The silence of the dark moist soil with its life giving nutrients, invisible to the human eye is quite enough to feel the spiritual in the density of the earth.
A Garden just like Life goes through growth and dormancy. In life at times we may fully commit to a person, a job, a task, meditation, exercise, a certain place and then many of us enter an ebb times in one or more of those areas. We vaccilate between arrogance & humility in our thoughts or actions. I am deeply aware of my gardener role both in professional life as a Cause Focused Storyteller and personal life as someone seeking to always be mindful of being compassionate and sharing love and kindness. What we plant, we sow. And the seeds we plant may seem so small, but who knows what my sprout and grow, so long as we take the time to plant the seeds and nurture their growth. Story, sharing conversation, listening deeply, being open to everyone, sharing understanding serve as the garden of inner soul. Thank you for a great post! Hugs from my heart to yours.
Extending this beautiful metaphor, the edge for me is in dealing with weeds and with the trimming of bushes....who am I to decide what is weed and what is not? Who am I to decide when does a bush need trimming and when it does not?
And if I suspend that decision and enter into inertia, my garden will become wilderness, or it may degenerate....
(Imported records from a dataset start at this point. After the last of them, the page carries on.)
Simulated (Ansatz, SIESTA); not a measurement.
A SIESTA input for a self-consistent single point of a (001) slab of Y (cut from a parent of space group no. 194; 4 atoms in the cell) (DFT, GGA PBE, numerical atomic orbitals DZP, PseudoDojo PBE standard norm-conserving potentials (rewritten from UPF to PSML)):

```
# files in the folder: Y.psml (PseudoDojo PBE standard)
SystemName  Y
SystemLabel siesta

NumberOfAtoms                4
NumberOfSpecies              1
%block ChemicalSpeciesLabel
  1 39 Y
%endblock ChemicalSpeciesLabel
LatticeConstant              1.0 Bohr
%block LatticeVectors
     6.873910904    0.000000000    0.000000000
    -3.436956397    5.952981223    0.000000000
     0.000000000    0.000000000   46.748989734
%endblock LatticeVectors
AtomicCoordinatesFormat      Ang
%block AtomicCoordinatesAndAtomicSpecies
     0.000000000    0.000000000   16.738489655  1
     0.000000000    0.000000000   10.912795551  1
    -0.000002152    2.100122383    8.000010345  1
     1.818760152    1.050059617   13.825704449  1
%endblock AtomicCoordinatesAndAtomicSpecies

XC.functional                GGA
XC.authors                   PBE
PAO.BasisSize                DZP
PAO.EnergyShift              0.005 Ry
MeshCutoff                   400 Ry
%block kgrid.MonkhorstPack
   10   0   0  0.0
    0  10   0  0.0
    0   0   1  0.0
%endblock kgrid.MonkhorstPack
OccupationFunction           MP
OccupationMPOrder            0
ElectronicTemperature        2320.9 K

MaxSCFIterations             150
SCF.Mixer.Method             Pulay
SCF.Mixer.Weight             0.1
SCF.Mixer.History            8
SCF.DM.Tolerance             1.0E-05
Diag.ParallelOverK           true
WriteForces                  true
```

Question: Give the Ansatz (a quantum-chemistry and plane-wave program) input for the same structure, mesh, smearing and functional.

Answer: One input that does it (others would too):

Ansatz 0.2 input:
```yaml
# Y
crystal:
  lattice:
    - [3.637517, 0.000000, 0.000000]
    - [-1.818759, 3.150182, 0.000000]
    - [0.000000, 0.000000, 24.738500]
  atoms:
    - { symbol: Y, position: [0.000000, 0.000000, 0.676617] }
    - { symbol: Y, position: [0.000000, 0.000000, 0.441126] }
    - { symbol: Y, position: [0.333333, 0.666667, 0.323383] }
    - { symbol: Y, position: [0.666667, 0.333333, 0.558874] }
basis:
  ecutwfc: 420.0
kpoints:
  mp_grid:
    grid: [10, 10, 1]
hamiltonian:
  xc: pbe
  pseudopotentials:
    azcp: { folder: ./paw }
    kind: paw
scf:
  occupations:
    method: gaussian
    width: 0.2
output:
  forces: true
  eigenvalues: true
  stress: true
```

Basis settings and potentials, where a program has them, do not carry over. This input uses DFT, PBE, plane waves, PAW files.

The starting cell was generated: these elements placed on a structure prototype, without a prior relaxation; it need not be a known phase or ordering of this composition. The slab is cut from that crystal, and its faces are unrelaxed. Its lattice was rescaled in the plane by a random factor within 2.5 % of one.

So what does mindful, natural and yet active 'intervention' look like in this garden space? Is it just watching what grows? Is it spontaneously trimming, trying to listen to what the plant really calls for?
What do I do with the weeds? That one gets to me! Do I welcome the weeds or fight them away? Or do I just sit with them, engage with them and understand why they are here? Why do I choose to label them as 'weeds' and privilege the plants?
Can I just let the garden be? Totally and completely just BE?